Recycling Association calls for Government to support paper and cardboard recycling

Article by Amanda Jasi

THE UK’s Recycling Association has called for Government to support investment in UK paper and cardboard recycling infrastructure following recent announcements on waste bans from China and Indonesia.

China recently confirmed its intention to ban import of recovered fibre grades by the end of the year, following waste import bans that the country introduced at the end of 2017, which included a ban on mixed paper. The country also intends to ban all solid waste imports by the end of the year, as part of a broader anti-pollution effort.

At the end of May, Indonesia announced a 2% contamination limit on imported paper and plastic waste. Recycling contamination is when non-recyclable material, or material not intended for a particular recycling stream, ends up in the system. According to Recycling Association CEO Simon Ellin, the country intends to reduce that limit further to 0.5%, which will affect the amount of waste the UK can export. Indonesia also announced that it would develop a roadmap, within six months of May’s announcement, for managing waste materials as an industrial raw material. The roadmap will include reducing tolerance boundaries and reducing import quotas in stages.

The UK uses 8m t/y of paper and cardboard, of which more than half is exported for recycling due to insufficient capacity, said Simon Ellin CEO of the Recycling Association. He added that about 3m t would go to China, but this is no longer possible given the mixed paper ban and the country’s gradually reducing import quotas.

The Recycling Association says that the recent announcements from China and Indonesia show that the UK Government needs to invest in greater mill capacity for paper and cardboard recycling. Countries such as Indonesia will remain vital for export in the short-term to enable the UK to achieve its circular economy aspirations, but the UK needs to invest in its papermaking sector, Ellin said.

He noted that the focus should be on developing infrastructure that meets the aims of the UK’s Resource and Waste Strategy, which sets out how the UK can preserve material resources by minimising waste, promoting resource efficiency, and moving towards a circular economy.

This should include investigating a possible pulp mill to allow export of recycled pulp to global manufacturing centres. According to Ellin, this is essential because when the UK buys manufactured goods from Asian countries it must return cardboard packaging materials to them as pulp to manufacture back into cardboard.

Additionally, the UK could invest in a mill producing finished paper or cardboard products, which could be sold in the UK, to the European Union, or globally.

 

Ellin called on the Government to work with the Recycling Association on a feasibility study to investigate the economic benefits of recycling infrastructure for paper and cardboard, as well as mechanisms for funding it.

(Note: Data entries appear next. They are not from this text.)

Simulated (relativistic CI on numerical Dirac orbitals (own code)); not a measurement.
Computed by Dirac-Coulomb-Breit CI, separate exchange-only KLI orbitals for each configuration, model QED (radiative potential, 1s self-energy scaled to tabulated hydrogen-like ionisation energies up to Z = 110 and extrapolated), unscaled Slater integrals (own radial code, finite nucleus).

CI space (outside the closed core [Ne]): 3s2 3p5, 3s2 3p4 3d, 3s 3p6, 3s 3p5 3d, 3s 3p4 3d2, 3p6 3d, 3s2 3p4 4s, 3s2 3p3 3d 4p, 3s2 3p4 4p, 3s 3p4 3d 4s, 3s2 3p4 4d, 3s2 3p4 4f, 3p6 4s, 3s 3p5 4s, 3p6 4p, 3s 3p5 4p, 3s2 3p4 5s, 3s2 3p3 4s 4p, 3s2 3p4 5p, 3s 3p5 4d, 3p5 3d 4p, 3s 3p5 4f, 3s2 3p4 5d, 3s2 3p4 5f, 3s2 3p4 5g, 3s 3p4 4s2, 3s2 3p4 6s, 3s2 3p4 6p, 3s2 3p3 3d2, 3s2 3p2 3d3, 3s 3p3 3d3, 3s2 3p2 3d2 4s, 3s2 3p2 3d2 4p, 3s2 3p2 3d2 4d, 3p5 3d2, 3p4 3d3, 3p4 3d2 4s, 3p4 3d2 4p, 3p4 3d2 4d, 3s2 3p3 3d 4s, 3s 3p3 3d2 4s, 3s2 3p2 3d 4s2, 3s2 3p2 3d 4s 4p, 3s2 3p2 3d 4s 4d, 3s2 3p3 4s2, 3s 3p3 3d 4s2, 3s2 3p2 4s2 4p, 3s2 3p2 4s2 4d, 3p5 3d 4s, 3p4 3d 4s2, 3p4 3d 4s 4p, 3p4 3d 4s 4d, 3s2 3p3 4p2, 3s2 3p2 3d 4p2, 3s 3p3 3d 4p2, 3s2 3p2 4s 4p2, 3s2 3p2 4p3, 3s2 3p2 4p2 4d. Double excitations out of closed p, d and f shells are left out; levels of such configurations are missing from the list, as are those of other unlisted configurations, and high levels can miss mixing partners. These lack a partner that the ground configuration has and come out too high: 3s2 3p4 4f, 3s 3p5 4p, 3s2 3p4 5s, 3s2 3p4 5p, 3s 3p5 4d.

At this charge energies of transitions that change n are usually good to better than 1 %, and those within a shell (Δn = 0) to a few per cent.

Ellin commented: “We will still export to Asia and have to ensure we send a high quality secondary commodity, but we also have to recognise that it is a constricting market with countries such as India, Vietnam and Malaysia also toughening up their import regimes.”

“The export market for paper and cardboard is, and will remain, essential to the UK economy. But we have to recognise that in a market of ever decreasing circles, we have to find the most economically and environmentally sustainable solution for all of the paper and cardboard we consume that is manufactured outside of these shores.”